Campbell Stetter

SPOLTIGHT: Band of Heathens Emulate The Temptations

There are few bands whose songs have been covered more than that of The Temptations. Whether you count karaoke renditions or official releases, “Build Me Up Buttercup” and “My Girl” are some of the greatest, widely known songs to take for a spin at any age. Another fan favorite and iconic Temptations track is “Papa Was a Rollin’ Stone,” which was most recently taken on by The Band of Heathens.

A rock group with a country edge, The Band of Heathens have always been acclaimed for their bluesy approach to what modern, 2000s-era rock and roll could be. It only made sense that they made “Papa Was a Rollin’ Stone” their own, as they have the right amount of talent to both respect the original while still maintaining their own Americana flare. It wasn’t without a little help from icon Ray Wylie Hubbard, however, who guests on the new Heathens release.

Collaborating with each other is a no brainer having been peers and friends for some time, but Hubbard is a Texas legend and solo star in his own right. The Band of Heathens are a group effort from start to finish, knowing that their bass lines would only be as slick with the guitar riffs surrounding it and specific drum beats holding it steady and so forth. It was the former’s idea, though, to work together and knock this utterly classic song out of the park in 2021.

In a press release, the solo artist explains, “If I couldn’t do ‘Papa Was a Rollin’ Stone’ with The Temptations the next best would be to do it with The Band of Heathens, so I did.”

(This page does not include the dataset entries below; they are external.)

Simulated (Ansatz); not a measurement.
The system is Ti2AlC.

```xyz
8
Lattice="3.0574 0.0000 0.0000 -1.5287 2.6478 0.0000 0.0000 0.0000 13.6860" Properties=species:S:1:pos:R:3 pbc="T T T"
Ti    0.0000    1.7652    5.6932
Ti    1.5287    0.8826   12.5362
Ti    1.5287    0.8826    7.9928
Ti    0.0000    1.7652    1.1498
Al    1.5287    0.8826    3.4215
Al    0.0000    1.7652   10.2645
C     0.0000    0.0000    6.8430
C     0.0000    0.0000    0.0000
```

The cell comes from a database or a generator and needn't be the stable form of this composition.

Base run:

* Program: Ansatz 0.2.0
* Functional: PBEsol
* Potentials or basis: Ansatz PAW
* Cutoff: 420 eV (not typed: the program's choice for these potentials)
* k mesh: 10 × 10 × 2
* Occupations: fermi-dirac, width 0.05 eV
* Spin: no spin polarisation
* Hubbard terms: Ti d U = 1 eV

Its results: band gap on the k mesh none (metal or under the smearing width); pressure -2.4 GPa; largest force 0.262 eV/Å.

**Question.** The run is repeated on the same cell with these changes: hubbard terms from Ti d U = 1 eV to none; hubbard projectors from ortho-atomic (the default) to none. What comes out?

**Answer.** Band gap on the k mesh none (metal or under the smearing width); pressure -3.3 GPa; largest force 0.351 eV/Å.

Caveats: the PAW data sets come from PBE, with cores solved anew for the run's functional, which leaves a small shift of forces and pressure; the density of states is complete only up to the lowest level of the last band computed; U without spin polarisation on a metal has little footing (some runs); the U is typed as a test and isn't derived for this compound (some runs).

And, boy, did he do it. This brand new cover of the song is set to be featured on The Band of Heathens’ forthcoming compilation album. Aptly titled Remote Transmissions, Vol 1, it is preparing for a Winer 2022 release. The band and Hubbard have set a rip-roaring stage for it, too. “Para Was a Rollin’ Stone” has never felt so ambitious or so American than now. There is this strength behind it that can only be found in pride and hope, resonating like never before. The edge based in a familial passing is still not lost, for the reminiscent ensemble style vocals are almost personified as a choir of hands holding someone up with warmth, closeness, melody, and harmony.

It’s not the 1970s anymore, but that time was filled with experimentation, collaboration, and art with heart. Both The Band of Heathens and Ray Wylie Hubbard are itching to bring that back, and it is with banding together on this memorable number that is going to do just that.